Smaller objects like moons and asteroids did not have as much radioactive material to start with. Yet Ceres’ cryovolcanoes appear young enough that core radioactive heating on its own is not to blame. Something else is afoot.
Voyager revealed that volcanism can be triggered by forces other than radioactive heating. Tidal friction, that gravitational taffy-pull between planets and moons, can generate prodigious amounts of internal heat. But not at Ceres. The lonely world is too far from other objects to be significantly affected by gravitational tugging. Another possibility has to do with what’s in the water. Materials like ammonia, methane, and various salts can lower the melting point of water ice — which any cryolava on Ceres could contain — enabling water to flow and cryovolcanic eruptions to take place even in the chilly temperatures of the asteroid belt. Since Dawn found evidence of carbonates and ammonia-rich clays on the dwarf planet’s surface, its observations hint at a subsurface sea laced with these materials.
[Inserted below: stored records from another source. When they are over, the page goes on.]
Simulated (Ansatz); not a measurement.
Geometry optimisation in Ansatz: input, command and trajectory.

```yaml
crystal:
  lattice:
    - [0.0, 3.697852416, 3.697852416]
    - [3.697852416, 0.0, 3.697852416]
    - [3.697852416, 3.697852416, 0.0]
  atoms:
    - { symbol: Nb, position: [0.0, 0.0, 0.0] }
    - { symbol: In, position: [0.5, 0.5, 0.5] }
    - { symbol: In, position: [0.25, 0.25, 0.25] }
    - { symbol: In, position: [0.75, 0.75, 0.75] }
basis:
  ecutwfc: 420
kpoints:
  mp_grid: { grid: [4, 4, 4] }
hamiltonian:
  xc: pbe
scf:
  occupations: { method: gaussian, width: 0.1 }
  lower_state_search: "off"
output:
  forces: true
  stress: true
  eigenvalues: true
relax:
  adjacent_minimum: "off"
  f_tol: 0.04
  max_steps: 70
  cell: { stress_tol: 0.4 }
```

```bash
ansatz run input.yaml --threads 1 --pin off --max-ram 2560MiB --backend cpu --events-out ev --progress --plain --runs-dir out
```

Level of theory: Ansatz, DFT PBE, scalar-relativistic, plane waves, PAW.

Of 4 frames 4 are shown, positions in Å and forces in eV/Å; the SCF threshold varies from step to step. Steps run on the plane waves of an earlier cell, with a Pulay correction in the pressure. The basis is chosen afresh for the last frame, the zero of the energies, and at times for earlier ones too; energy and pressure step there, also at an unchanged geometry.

The cause of the alien volcanism on Ceres remains a mystery, but the Dawn team has put forth several possibilities. One possible explanation is that a large impactor struck the primordial Ceres after it had differentiated. The impact could have pulled hot rock and radioactive material up from the deep layers of Ceres’ mantle, placing pockets of geologically warm material close to the surface.
Whatever their origin, the bizarre sludge volcanoes of Ceres put the small world in good company with exotic Enceladus, Europa, Pluto, and the other cryovolcanic worlds of our solar system. What we do know is that Ceres challenges our preconceptions of what a volcanic world should look like, and how it should arise. But challenging our preconceptions is one of the great values of science.